Which is correct when referring to the punishment gotten by an evil-doer: just deserts or just desserts?
"Just deserts" refer to the consequences that are deserved. However, "desserts" refer to a part of a meal. Changing the spelling of the word in this case changes the meaning entirely, unlike the examples above.
Therefore, "just deserts" is deserved consequences and "just desserts"(there is no such phrase) refers to a deserved refreshment after a meal.
On my NOAD, the third meaning of "desert" is this one:
A person's worthiness or entitlement to reward or punishment: "the penal system fails to punish offenders in accordance with their deserts."

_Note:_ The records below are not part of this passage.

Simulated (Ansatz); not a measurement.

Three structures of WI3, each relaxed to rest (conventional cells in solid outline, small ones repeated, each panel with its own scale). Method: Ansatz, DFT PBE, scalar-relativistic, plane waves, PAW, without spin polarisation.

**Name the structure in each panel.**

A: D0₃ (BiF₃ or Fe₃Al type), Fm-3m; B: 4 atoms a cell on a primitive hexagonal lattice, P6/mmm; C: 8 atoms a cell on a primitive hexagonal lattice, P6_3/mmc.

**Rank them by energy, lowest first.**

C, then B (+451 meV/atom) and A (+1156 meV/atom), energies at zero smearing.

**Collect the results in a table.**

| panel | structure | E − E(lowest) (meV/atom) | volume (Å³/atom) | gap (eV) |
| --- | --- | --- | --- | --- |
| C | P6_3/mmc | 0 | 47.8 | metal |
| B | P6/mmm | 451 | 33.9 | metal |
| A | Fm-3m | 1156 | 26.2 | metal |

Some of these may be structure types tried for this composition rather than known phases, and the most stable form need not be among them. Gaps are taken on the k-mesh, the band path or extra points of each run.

Then it gives one entry in the Phraseology section:
get (or receive) one's just deserts:
receive the appropriate reward or (more usually) punishment for one's actions: "those who caused great torment to others rarely got their just deserts."
Finally, the etymology:
Middle English: via Old French from deservir ‘serve well’ (-> deserve ).
There is also an entry on the OALD.
The problem here is that in the phrase "just deserts", the word is pronounced identically to "desserts". The word "deserts" isn't actually all that commonly used outside of this idiom, so most people think that spelling refers only to a geographic zone receiving minimal rainfall (e.g. Sahara desert). "Just Desserts" is simply a spelling error, unless it is being used as the name of a bistro specializing in after-dinner snacks.
The correct phrase is just deserts.
According to Wiktionary,
just deserts (plural only)
(idiomatic) A punishment or reward that is considered to be what the recipient deserved.
It may appear that they're getting ahead by cheating, but they'll get their just deserts in the end.
Deserts here is the plural of desert, meaning "that which one deserves". It is rarely used with this meaning outside this phrase.
The spelling just desserts is commonly seen but is incorrect. The misspelling is occasionally used deliberately as a play on words in the names of restaurants etc.